Can I opt-out of receiving advance Child Tax Credit payments?
Yes! The IRS has a dedicated tool for managing payments. At present, this tool only allows taxpayers to verify that they are enrolled, update banking information, or unenroll from payments. Eventually, this tool will allow taxpayers to make changes to their filing status, dependents, income, and to re-enroll. The deadline for opting out of the July payment was June 28. Here are the deadlines for making changes for future payment dates:
- August 13 payment: unenroll by 8/2/2021
- September 15 payment: unenroll by 8/30/2021
- October 15 payment: unenroll by 10/4/2021
- November 15 payment: unenroll by 11/1/2021
- December 15 payment: unenroll by 11/29/2021
Who should consider unenrolling from advance Child Tax Credit payments?
You might want to unenroll if any of these situations apply to you. If you filed a joint return in 2020, both spouses will need to unenroll separately.
- Your income rose in 2021. The IRS will be estimating payments based on your 2020 tax return. If your 2021 income is anticipated to rise above any of the above phase-out limits, you may want to unenroll.
- You generally owe tax when you file your tax return. Because these payments are an advance on the Child Tax Credit, any payments you receive may increase the amount of federal tax you owe when you file your 2021 return.
- Your marital or filing status will be different this year. If you are divorced or married in 2021 or will be filing your 2021 return using a different filing status, this may change the amount you will be eligible for when you file your 2021 return.

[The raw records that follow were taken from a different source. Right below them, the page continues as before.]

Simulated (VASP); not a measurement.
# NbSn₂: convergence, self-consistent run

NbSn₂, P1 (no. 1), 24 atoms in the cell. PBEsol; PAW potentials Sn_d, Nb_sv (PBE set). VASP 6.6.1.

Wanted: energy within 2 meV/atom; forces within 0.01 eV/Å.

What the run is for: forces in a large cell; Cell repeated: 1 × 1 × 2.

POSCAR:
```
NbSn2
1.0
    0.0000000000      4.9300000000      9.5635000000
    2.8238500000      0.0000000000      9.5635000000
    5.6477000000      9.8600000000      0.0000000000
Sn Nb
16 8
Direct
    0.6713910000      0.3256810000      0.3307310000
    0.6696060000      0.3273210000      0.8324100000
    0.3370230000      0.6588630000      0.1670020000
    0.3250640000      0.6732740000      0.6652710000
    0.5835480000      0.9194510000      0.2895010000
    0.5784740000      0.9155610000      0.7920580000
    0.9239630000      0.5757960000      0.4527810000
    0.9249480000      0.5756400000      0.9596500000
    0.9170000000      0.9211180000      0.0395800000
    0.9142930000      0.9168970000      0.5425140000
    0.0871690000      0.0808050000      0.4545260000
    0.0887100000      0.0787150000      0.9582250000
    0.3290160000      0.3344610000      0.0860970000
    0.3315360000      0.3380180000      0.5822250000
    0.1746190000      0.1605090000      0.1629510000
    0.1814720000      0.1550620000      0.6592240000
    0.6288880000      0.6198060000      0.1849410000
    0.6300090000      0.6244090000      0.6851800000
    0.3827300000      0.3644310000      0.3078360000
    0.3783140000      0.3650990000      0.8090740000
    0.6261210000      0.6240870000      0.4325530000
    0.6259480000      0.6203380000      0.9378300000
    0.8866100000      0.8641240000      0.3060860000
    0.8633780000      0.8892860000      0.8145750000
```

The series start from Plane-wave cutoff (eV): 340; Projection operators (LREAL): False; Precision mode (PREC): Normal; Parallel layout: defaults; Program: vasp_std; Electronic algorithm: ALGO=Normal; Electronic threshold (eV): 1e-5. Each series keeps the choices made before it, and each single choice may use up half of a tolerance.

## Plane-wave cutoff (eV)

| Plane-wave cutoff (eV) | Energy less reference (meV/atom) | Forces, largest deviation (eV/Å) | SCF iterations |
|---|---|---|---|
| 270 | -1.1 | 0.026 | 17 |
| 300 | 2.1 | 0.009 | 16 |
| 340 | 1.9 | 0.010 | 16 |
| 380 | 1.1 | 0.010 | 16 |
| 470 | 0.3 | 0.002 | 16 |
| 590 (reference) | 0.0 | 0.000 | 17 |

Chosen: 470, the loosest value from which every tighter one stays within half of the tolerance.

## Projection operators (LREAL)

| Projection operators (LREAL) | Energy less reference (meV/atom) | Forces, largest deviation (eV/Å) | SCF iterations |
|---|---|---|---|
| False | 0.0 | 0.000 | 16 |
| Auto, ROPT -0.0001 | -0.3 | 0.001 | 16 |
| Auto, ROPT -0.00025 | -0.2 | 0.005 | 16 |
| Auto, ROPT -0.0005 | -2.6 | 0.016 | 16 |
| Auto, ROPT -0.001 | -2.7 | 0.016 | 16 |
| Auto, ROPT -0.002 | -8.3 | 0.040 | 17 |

- Your dependents will change this year. Divorced couples with split custody arrangements may need to unenroll if they will be claiming different dependents on their 2021 tax returns. Taxpayers with children who will be aging out of the credit may also want to unenroll. Eventually, the IRS tool for managing payments will allow taxpayers to update filing status and dependents, but as of now, that change is not available.
- You would prefer one lump sum payment: If you opt-out of the monthly payments, you will still get the funds if you end up qualifying in the form of a tax “payment”, which you can apply to other tax due, apply to 2022 estimates, or receive in a refund.